However, The Guardian notes that she was riding the e-scooter at a roundabout in Battersea, south-west London, when she was hit by a truck. Apparently, the roundabout has a history of fatal crashes involving cyclists, despite the fact that it recently received a separate lane just for them, which separates them from traffic. The layout was deemed “confusing,” according to the report.

Police have confirmed the fatal collision but, until the investigation is concluded, they can’t do the same about the victim’s identity. Hartridge’s death has also prompted a quick response from the country’s Ministry of Transport Michael Ellis, who wants companies sharing e-scooters to be more transparent with their customers.

In Britain, it is illegal to ride an e-scooter, Go-Ped, Segway, powered unicycle on the public roads. Or on the pavement, in the bicycle lane, for that matter. With all that, riders use both and, in the case of the former, they put themselves in grave danger.

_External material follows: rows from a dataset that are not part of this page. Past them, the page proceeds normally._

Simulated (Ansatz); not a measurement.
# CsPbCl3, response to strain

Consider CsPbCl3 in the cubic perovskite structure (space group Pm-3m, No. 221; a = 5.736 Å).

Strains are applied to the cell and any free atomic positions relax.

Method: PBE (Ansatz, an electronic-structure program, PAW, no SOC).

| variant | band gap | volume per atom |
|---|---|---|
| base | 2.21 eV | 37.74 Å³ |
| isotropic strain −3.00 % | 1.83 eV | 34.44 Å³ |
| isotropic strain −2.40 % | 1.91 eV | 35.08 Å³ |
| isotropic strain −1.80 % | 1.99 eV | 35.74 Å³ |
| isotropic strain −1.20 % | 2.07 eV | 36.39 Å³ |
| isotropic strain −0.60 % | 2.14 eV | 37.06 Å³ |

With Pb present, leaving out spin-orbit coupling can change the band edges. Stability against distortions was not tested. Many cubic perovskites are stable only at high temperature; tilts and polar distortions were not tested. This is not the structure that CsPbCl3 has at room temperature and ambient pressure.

“Micromobility products are appearing in countries across the globe and are an exciting innovation for which we know there is demand,” Ellis says, as cited by the same media outlet. “However, safety must always be our top priority when considering their use on public highways in this country.”

“We are examining whether they can be used safely on the road – and if so, how that should be regulated to ensure the public’s safety. However, companies must understand that reviewing laws does not necessarily mean laws will change,”
Ellis adds. “People who use e-scooters need to be aware it is currently illegal to ride them on the pavement and the road.”